A. Typical Transaction

The Grantor transfers real or personal property (e.g., a partnership interest) to an irrevocable trust and reserves the right to receive annual distributions from the trust for a specified term. After the specified term of years has expired the property is distributed to, or held in trust for, the family member beneficiaries.

B. Tax Consequences

1. Income Tax Consequences
The Grantor is taxed on income distributions received from the trust during the period of the retained income interest. The trust is taxed on any trust income not distributed. Principal distributions to the Grantor are not taxed.
2. Gift Tax Consequences
The Grantor has made a gift of the property transferred into trust but the value of the gift is only a fraction of the fair market value of the property.
a. The amount of the gift is the fair market value of the property transferred reduced by the Grantor’s retained income interest determined by the IRS tables (i.e. the longer the income interest and the higher the rate of return the smaller the gift).
b. The gift takes place at the time the property is transferred into trust. No further gift occurs when the property is distributed to the family member beneficiaries, regardless of any increase in value of the property at that time.
c. Generally, no gift tax will be payable although a portion of the Grantor’s unified estate and gift tax credit will be used.
3. Estate Tax Consequences
If the Grantor survives the specified term of the income interest, the entire value of the trust, including any appreciation, will be excluded from his or her estate at death.
a. If the Grantor dies during the specified term of the income interest, all or a portion of the value of the property will be includable in his or her estate.
b. Even if the property is includable in the Grantor’s estate, a marital deduction may be available to postpone taxes until the death of the Grantor’s spouse.
4. Illustration
(The exact figures of which will depend on the then-applicable interest rate.) A 55 year old Grantor who transfers property worth $1,000,000 into a Grantor Retained Annuity Trust (GRAT) and reserves an annual annuity of $60,000 for 15 years will have made a gift of approximately $234,000 (not $1,000,000). No gift tax will be paid but the Grantor will have used $234,000 of his or her $534,000 (beginning in 2014) gift tax applicable exclusion amount. At the end of 15 years, the property will be distributed to or held for the benefit of the Grantor’s family member beneficiaries. If the Grantor’s death occurs at age 70 when the property, in the hands of the beneficiaries, is presumably worth $2,226,314, the Grantor’s estate tax savings could exceed $890,000. The savings result from the use of the GRAT and the normal benefits of giving away property that appreciates in value.
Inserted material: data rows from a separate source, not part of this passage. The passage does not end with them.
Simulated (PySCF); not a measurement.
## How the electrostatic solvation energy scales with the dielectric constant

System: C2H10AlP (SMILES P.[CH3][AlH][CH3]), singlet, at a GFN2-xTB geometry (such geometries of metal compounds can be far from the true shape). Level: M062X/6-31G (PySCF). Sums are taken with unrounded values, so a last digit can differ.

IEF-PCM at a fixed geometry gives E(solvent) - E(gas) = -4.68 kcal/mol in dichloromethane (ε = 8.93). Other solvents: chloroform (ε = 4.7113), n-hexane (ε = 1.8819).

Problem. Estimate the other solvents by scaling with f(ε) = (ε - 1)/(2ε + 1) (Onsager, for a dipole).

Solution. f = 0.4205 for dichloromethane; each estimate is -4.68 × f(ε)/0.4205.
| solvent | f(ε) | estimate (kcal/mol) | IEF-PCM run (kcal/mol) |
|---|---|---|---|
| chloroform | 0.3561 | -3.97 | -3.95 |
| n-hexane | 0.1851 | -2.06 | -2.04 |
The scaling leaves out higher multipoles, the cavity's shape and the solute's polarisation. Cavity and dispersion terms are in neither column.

C. Advantage of Funding with High Yield Investments

1. The use of a Grantor Retained Annuity Trust (GRAT) is most suitable in situations where the trust can be funded with high yield investments as illustrated by the following examples (assuming the applicable interest rate for valuing such trust is 2.2%, January 2014 7520 rate):
a. A 6% interest retained by the Grantor at age 55 for 15 years in a GRAT results in only 23% of the contribution to the trust being considered a gift.
b. A 7% interest retained by a Grantor at age 55 for 15 years in a GRAT results in only 11% of the contribution to the trust being considered a gift.
c. A 8% interest retained by a Grantor at age 55 for 15 years in a GRAT results in none of the contributions to the trust being considered a gift.
2. Contributions to a GRAT of S Corporation stock, limited partnership interests or other partial interests with applicable discounts will help produce a high-yield investment. For example, assume that (i) a limited partnership interest worth $1,000,000 in the hands of the Grantor which yields a 7% return (i.e. $70,000 per year) and appreciates at 3% is given to a GRAT; and (ii) the appropriate discount in valuing the gift of the limited partnership interest is 30%. The net result is that a gift valued at zero with a $70,000 annual return for 15 years produces an estate tax savings of approximately $750,000.

D. Tangible Personal Property

Tangible personal property, such as artwork, can be used to fund Grantor Retained Income Trusts (GRITs). The estate and gift tax savings of GRITs funded with such assets are even more significant than the tax savings resulting from GRATs funded with investment assets.

E. Short Term GRAT

A Short Term GRAT (e.g., a 2-5 year term with a very high retained interest) may be used to transfer growth in an investment with little or no gift tax consequences and very little tax risk.

For example, the contribution of a $1,000,000 asset to a 3 year GRAT requiring a payment to the Grantor (assumed to be age 55) of 36% per year, payable out of principal (i.e. part of the asset transferred) if the income is insufficient, would result in a gift valued at zero.

1. Over the 3 year period the Trust would return to the Grantor $1,080,000 ($360,000/year), the amount of the initial contribution plus $80,000 in earnings or growth.
a. If there is no more than ordinary earnings and no growth in the value of the asset, the Grantor would have his entire contribution back and would have gained nothing.
b. If there are extraordinary earnings and/or growth in the value of the asset, the increased value would be transferred to the remainder beneficiaries at zero gift tax cost.
2. As the Grantor receives a return of principal (i.e. part of the asset originally transferred) as part payment of the $360,000 distribution, he or she could re-contribute that portion of the asset to a new Short Term GRAT.

F. Ability to Create a “Zeroed-Out” GRAT

In the past, the IRS has taken the position that a taxpayer could not create a “zeroed-out” GRAT, i.e. a GRAT that resulted in the value of the gift being equal to zero. It has been the IRS’s opinion that no matter how large the annuity payments were, a minimum value still must be assigned to the gift (based upon certain actuarial assumptions). A recent landmark Tax Court case overruled the IRS regulations and held that, if properly designed, a gift to a GRAT could result in the value of the remainder interest (i.e. the value of the gift) being equal to zero.